Motion planning: the use of computational methods to generate a robot's motion to achieve a specified task.

Motion planning is a critical component of any autonomous system that exhibits intelligent behavior. It plays a central role in the ecosystem of components of a robot, since the inputs to a planner include the robot’s state (coming from localization), environmental conditions (coming from perception), dynamic predictive models (coming from calibration and simulation), and task specification (coming from systems engineers and human supervisors), and the output of a motion planner is a low-level motion representation (sent to the controller). In short, motion planning governs how *all of the knowledge* available to the system influences *all actuation decisions*.
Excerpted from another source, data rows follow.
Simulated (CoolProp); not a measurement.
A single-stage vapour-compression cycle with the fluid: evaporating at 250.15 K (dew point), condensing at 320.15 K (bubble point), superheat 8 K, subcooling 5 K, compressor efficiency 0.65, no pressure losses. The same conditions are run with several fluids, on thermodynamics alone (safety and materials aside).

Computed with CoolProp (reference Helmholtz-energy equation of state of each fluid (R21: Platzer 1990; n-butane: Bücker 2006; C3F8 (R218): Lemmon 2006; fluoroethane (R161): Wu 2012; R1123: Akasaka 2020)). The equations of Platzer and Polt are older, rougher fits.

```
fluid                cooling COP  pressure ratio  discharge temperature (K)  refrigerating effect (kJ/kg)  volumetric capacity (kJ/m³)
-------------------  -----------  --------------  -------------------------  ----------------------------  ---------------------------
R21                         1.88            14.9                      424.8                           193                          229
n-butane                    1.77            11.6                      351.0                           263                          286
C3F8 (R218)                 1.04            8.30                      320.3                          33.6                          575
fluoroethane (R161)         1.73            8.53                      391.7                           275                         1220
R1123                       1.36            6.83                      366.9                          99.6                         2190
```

The three inputs into a motion planner are the system state, the system model and the task specification. For example, in the context of autonomous vehicles, the system state may specify the vehicle’s state, the map around it, and the state and intentions of other agents. The system model predicts how the system state changes in the future, conditioned on the robot’s decisions. The task specification includes cost function(s) that measure the quality of candidate motions as well as constraints that the motion must meet. For example, an autonomous vehicle may wish to maximize ride comfort while also remaining collision-free, staying within a lane, etc.

In Chapters 9 and 10, we will focus mainly on the problem of *kinematic motion planning* (aka
path planning), defined as follows:

Kinematic motion planning(akaPath planning): the use of computational methods generate a continuous path between two robot configurations while respecting joint limits and avoiding obstacles.

This is purely a *geometric* problem that sidesteps the complexity of timing and dynamics.
The resulting path is much like a route planned on a map, which instructs you the sequence of routes and
turns to take to reach the goal, but not how quickly to drive. Although this doesn't solve the motion planning problem in its entirety, the resulting algorithms are still quite useful for robot manipulators and high-level routes for mobile robots. Indeed, the techniques studied for this simplified problems are often used in practice because it is relatively straightforward to construct schemes for some robots (e.g., industrial
robots and differential drive mobile robots) to track a geometric path. Also, by studying the kinematic problem we introduce computational representations, algorithms, and complexity theorems used
ubiquitously in robot decision making.

Highly dynamic robots like autonomous cars and agile drones will require reasoning about dynamics *upfront* during the planning procedure. We will discuss how to plan for these systems in Chapter 11. Later will revisit the problem of
dynamics and uncertainty in Section IV.

In the final chapter of this section we discuss specialized applications of planning to multi-agent systems, planning for manipulation and legged locomotion, and integrating motion planning with high-level reasoning.

Because it is natural for humans to navigate their environments (at least outside of hedge mazes!) the motion planning problem at first glance may appear to be somewhat straightforward. Our brains quite naturally build mental maps of the space of possible movements when looking at obstacles around us. However, this spatial reasoning is nontrivial for robots, which must break down the navigation task into a sequence of low-level actions.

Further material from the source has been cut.